When questioned why he didn't, Mr Dann took issue with suggestions from the appeal judges that he decided to 'roll the dice' and continue with the trial instead of asking for the jury to be discharged 'to maximise his chances of an acquittal'.
Had the jury been discharged then, Lynn would have been forced to give evidence again to a different jury and face the prospect of evidence not used in that trial being put into the next, he said.
'A decision had to be made by the applicant,' he said.
'We're talking about someone who's faced with an impossible forensic decision. It's two evils that he's facing, both of them are unfair. adding that he was trying to choose the lesser of two evils that are upon him.'
The remains of Russell Hill's tent after Greg Lynn allegedly torched it
He told the appeal judges they could still intervene, despite having made no application for discharging the jury, giving examples of other cases where a re-trial was ordered in similar circumstances.
'Despite there being no application for discharge, the appeal against conviction is successful because the court has a duty to intervene where a substantial miscarriage of justice is identified,' Mr Dann said.
Mr Dann said Justice Croucher had repeatedly warned Mr Porceddu to 'stick to the rules' and remarked he was 'wincing' and 'flabbergasted' by the prosecutor’s repeated breaches.
The barrister claimed said the breaches were so 'egregious' and a 'gross departure of the proper processes' at trial that his client did not get a fair trial.
The Victoria's Director of Public Prosecutions, Brendan Kissane KC, attempted to counter Mr Dann's arguments.
He came under immediate fire from experienced appeal judge Phillip Priest, who branded elements of Mr Porceddu's performance during the trial a 'disgrace'.
He further pondered how the director could even attempt to defend some of the decisions that were made by his team during the trial.

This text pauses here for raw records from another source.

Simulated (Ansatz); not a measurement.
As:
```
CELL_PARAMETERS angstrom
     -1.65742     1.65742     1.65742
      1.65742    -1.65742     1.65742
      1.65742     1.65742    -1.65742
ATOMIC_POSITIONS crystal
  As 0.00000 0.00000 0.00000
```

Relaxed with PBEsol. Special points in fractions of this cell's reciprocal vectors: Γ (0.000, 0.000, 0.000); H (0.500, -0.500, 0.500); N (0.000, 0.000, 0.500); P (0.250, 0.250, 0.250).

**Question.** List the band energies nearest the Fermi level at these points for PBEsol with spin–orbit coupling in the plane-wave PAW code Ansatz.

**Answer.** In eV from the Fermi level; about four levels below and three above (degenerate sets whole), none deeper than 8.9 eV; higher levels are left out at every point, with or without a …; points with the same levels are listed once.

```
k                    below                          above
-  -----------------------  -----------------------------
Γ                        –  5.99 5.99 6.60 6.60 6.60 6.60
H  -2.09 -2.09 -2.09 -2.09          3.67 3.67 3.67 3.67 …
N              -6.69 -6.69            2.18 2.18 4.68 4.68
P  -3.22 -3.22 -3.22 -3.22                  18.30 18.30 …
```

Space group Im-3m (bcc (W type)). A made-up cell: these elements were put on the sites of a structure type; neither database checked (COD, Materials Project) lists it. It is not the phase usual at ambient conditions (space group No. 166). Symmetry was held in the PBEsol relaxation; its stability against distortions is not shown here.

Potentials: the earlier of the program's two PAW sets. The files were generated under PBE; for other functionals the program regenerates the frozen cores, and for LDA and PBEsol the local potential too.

'It is a disgrace that the prosecutor did not call that evidence,' he said in relation to one of Mr Dann's complaints against the prosecutor.
Greg Lynn could soon be released from his chains
The judge was scathing of Mr Porceddu's closing address to the jury, agreeing with Lynn's barrister that he did indeed break the rules of fairness.
'I mean I'm not suggesting it was a perfect cross examination.' Mr Kissane said.
Justice Priest suggested the breaches were of such a concern Justice Croucher had no choice but to provide more than a dozen directives to the jury in the hope of steering it to a sound verdict.
'He was so concerned about the prosecutor's behaviour in cross examination, he felt moved to give very strong directions about it,' he told Mr Kissane.
Mr Kissane argued the directions provided to the jury wiped the slate clean about any notion the jury had been misled.
'We say that once the direction is given, there's no miscarriage of justice,' he said.
He was wrong.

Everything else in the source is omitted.